I think that my appetite is increasing some.  I am eating larger portions than before, which are still a little less than I'd eat non-pregnant.  If I splurge, I feel so blerg that I can't find the motivation to do anything at all, not even (or especially not) dishes.  Chris has taken over dish duty in the evenings because I'm just so done by then.  My weight is doing OK, though, I think.  Over a couple of months, I wasn't gaining much (a pound every two weeks?) despite eating frequent, small meals; however, I think I'm at about 20 pounds gained, maybe a little less, so I am on pace to be at a good place when Jack comes.  For a long while, I had been craving icy, sour things, but lately, I don't know, nothing sounds great.  We tried splitting a blue raspberry drink from Dunkin Donuts between the three of us the other night to celebrate finishing the spring semester, but, meh, I'm just not into it anymore.  That's actually probably a good thing.  I'll just try to focus on drinking more water in the meantime.

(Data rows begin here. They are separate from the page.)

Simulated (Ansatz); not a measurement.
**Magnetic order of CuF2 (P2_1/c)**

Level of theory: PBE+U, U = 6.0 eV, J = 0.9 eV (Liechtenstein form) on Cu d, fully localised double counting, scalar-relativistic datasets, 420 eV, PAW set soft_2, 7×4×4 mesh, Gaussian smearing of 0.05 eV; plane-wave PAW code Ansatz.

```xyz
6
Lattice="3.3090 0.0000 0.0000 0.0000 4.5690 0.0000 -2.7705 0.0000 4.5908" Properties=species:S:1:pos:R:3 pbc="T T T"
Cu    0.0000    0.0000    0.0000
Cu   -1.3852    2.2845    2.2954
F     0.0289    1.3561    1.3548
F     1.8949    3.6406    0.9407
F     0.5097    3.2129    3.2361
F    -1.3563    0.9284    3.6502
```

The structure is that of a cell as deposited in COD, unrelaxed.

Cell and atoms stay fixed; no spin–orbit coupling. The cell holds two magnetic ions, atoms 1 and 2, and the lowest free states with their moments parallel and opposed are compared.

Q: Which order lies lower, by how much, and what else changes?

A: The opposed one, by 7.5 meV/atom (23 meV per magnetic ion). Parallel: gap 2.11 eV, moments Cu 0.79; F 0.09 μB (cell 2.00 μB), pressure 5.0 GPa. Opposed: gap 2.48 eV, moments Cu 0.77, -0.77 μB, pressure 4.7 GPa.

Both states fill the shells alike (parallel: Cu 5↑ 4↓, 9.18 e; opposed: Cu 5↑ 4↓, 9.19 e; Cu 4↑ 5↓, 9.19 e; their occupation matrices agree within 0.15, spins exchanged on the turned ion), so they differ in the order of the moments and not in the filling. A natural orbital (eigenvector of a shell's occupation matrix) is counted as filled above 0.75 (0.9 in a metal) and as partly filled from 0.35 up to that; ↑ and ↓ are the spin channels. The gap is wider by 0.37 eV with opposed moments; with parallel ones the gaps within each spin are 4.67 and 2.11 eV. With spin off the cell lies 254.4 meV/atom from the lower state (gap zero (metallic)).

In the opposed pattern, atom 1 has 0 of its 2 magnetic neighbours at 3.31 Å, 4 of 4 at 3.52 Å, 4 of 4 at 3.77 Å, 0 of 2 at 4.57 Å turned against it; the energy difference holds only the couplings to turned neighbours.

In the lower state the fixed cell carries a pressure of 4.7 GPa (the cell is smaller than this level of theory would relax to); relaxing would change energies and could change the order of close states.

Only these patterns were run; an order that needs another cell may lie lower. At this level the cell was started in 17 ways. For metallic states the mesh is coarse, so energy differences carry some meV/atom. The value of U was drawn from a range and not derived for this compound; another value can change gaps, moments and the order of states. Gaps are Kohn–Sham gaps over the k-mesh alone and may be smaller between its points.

Summer is my favorite season.  The beach, the pool, the warmth, the fruit, eating outside...  I was kind of worried about Jack coming right in the middle of the summer because I thought I'd feel too horrible at the end of my pregnancy to enjoy any of the usual summer activities and that then I'd have my hands full adjusting to a newborn.  I worried the summer would breeze by and we'd be stuck in another long, cold, nasty winter.  However, we've been doing a LOT of work to make our backyard into a tropical oasis, so I honestly don't even miss the beach too much.  And, you know, we might figure something out beach-wise too.  Until then, just stepping into our backyard is enough to make it feel like I'm at a resort.

This pregnancy, I have lived in four tank tops, two shirts, a pair of leggings, and two pairs of jeggings.  I also have a pair of non-maternity shorts that fit OK.  Instead of buying maternity shorts, I cut off one of the pairs of jeggings.  At first, it felt short-sighted.  Then I remembered that I won't be pregnant come fall when the weather grows cooler.  Well, it didn't work out as awesome as I hoped (the shorts are kind of too tight around my legs since they were jeggings), but it's nice to have another option.

Jack is moving a lot, especially when I eat.  I say that every time, but he is.  I love feeling him punch and kick and shift around.  It really blows my mind that he is in there--I never fully comprehend pregnancy.

When I break down the weeks and all of the exciting things we have going on, it feels like Jack will be here in no time.  In fact, it seems like it is just days away.  I hope it keeps feeling that way so I don't go too nuts waiting.  I am feeling antsy in my own skin.  It's not that I dislike being pregnant or that I even want it to end immediately necessarily, but I'm just ready to meet our boy.  I worried so much about missing feeling Eliot move at the end of my pregnancy--I thought I'd wake up the next morning and feel sad.  I was wrong.  Not only did I not wake up (because I never fell asleep), but I didn't miss being pregnant at all.  I was too captivated by our new baby boy.  I know it will be the same again, but that doesn't mean I'm not trying to hang on to each moment of this pregnancy and feeling for each kick.  That antsy feeling, though, it lingers still.  Just five or six more weeks.  Getting there.